Way (2013) described use-cases appropriate for MT based on the perishability of texts, but increases in quality, coupled with economic considerations, mean that MT is being pressed into action in more workflows, and MT post-editing has gone mainstream (Lommel and DePalma 2016). Cognisant of this, Way updates his assessment of MT today in his contribution, explaining the “proper place” of MT, human and automatic evaluation metrics, and task-based MT evaluation. He addresses the weaknesses of automatic evaluation, and describes the changing nature of MT systems. Finally, he examines how MT is currently deployed, and considers associated questions of MT quality expectations and perception, and his prediction of its continued use as a production tool alongside translation memory.
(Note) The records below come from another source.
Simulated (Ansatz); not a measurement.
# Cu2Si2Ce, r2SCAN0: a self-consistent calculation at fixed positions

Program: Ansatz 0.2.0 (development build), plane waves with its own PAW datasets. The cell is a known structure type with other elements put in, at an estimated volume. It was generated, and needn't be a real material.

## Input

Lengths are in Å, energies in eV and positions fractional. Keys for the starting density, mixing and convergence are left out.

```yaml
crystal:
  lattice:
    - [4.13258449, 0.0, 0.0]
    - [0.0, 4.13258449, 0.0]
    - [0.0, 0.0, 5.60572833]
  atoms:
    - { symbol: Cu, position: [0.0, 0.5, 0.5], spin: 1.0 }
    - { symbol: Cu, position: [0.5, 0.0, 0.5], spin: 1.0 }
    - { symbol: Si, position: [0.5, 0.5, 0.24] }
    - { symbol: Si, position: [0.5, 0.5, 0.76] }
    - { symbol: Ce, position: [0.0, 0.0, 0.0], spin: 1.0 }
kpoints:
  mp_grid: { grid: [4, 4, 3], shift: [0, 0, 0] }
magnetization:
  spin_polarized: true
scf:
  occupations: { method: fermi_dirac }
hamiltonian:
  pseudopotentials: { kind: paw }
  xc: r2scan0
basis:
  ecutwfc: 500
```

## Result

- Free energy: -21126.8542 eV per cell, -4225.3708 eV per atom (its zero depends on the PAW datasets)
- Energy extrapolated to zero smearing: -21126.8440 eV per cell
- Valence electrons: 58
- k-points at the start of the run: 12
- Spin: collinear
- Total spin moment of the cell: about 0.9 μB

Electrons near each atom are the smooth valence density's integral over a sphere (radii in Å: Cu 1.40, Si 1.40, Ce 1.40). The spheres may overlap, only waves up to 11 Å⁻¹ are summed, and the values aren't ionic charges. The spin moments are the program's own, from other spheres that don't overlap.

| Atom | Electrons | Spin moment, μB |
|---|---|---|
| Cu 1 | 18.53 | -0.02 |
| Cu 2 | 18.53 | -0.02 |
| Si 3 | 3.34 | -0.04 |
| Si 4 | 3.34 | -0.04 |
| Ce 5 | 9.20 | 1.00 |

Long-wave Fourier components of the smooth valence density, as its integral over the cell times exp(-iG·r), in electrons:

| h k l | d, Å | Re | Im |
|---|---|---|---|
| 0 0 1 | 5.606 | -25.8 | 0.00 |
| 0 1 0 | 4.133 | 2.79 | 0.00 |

Audiovisual translation (AVT) is absent from contemporary discussions of TQA, especially in the context of translation technologies of MT and post-editing. Doherty and Kruger remedy this with a comprehensive overview of the state-of-the-art in computer-aided AVT, and the difficulties of assessing whether translated media, consumed using a wide range of media devices, translated employing a functionalist approach, meet the needs of a heterogeneous audience. The authors consider the difficulties of merging the distinct AVT quality needs, usually prescriptively imposed (see Ivarsson and Carroll 1998), with concepts in TQA (such as accuracy) when spatial and temporal constraints may require the subtitler to substantially reformulate a target segment. They believe that the fields of language technology and AVT are (and should be) convergent and that this convergence, along with insights from cognitive translation studies, will help to show a holistic way in which traditional and new metrics can be used complementarily for measuring AVT quality.
The chapters in Part III present empirical studies, employing novel applications of TQA. One suggestion from Way’s contribution on quality expectations of MT is “system-internal confidence measures”. Relatedly, in this chapter, Specia and Shah discuss the historical background, and “promising practical uses” of MT quality estimation (QE). The purpose of QE is to provide an indicator of quality for individual MT outputs in use, where reference segments are not available. The authors describe several possible applications of sentence-level QE, such as to predict post-editing effort, to select a preferred translation from several produced by different MT systems, to choose effective MT training data, or to identify samples for human evaluation using an error typology (rather than sampling randomly), and provide experiment results to show to what extent QE has worked in a research environment. MTQE is very much an active research topic today, and the authors are clear that this is “far from a solved problem”. However, they envisage that successful deployment of MTQE has “immense potential to make MT more useful to end-users of various types”.
O’Brien, Simard and Goulet explore the potential of using MT and self-post-editing as a second-language academic writing aid. The authors choose an interesting range of quality assessment measures, comparing participant perceptions, temporal effort (time spent), and revisions required when participants write an academic abstract in their first language, then machine translate and self-post-edit it, and when they write the abstract in English (their L2). Results are also compared using an automatic grammar- and style-checking tool. Participants were generally impressed with the quality of MT output, but some had difficulty in finding the appropriate terminology in their native language, as they were used to using English language terms. This study demonstrates the potential for reducing the cognitive burden of authors when accessing international academic publishing via the current lingua franca of English.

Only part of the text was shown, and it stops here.